Police waited on the door, and reminders boomed out about looking after your bags. As they used to say in the ads, it could only be Israel - although we were, in fact, about to listen to Beethoven in London.

The Israel Philharmonic and Beethoven are practised bedfellows. Thirty years ago, the Philharmonic's partnership with Zubin Mehta made its name with high-voltage performances of the late Romantic repertoire. So this Beethoven had a continuity with the way he was played half a century ago, when Mehta soaked up Viennese styles as a student: large string sections, spacious, straightforward shaping and a serious manner enlivened by an apparently total awareness of internal detail. But it was given distinction by Mehta's own inimitable touches.

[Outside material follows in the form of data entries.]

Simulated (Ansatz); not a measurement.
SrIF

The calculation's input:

With many conductors, the personal touch is in some sense an overlay. But Mehta produces an energy of articulation that can fine-tune the excitement without having to speed, or be over-emphatic, or to cosset phrases. There is a security of ensemble within which invigorating details easily take their place. In the introduction to the Violin Concerto, and several times during the opening movement of the Seventh Symphony, you could notice some subsidiary line that you might not usually be aware of, not because it stood out but because it contributed to the larger symphonic process.

To take an obvious feature, the way the woodwind articulated that same movement's repeated rhythmic pattern - just enough air after the first sustained note - immediately gave a lift to the pulse of the music. Oddly, it didn't happen when the pattern transferred to the strings, and the middle of the movement came dangerously near to plodding. But the end made up for it with a superbly articulated bass line, relentless crescendo, and finally unbounded vigour. Nobody does codas like Mehta. The double-basses remained the stars of the orchestra's resplendent strings, hugely sonorous and incisive, and crucial in setting up the symphony's climaxes.

In the concerto, all string sections were reduced and the woodwind had more chance to shine. The soloist Nikolaj Znaider played with enormous dynamic range and, at least to start, more subtlety than a typical Juilliard product. It wasn't quite the same later, but the finale's central melody made an impact with more than usually heartfelt expression.

In encore, the Fledermaus overture was a gesture of inclusiveness, and the performance had as idiomatic a twinkle as you could want.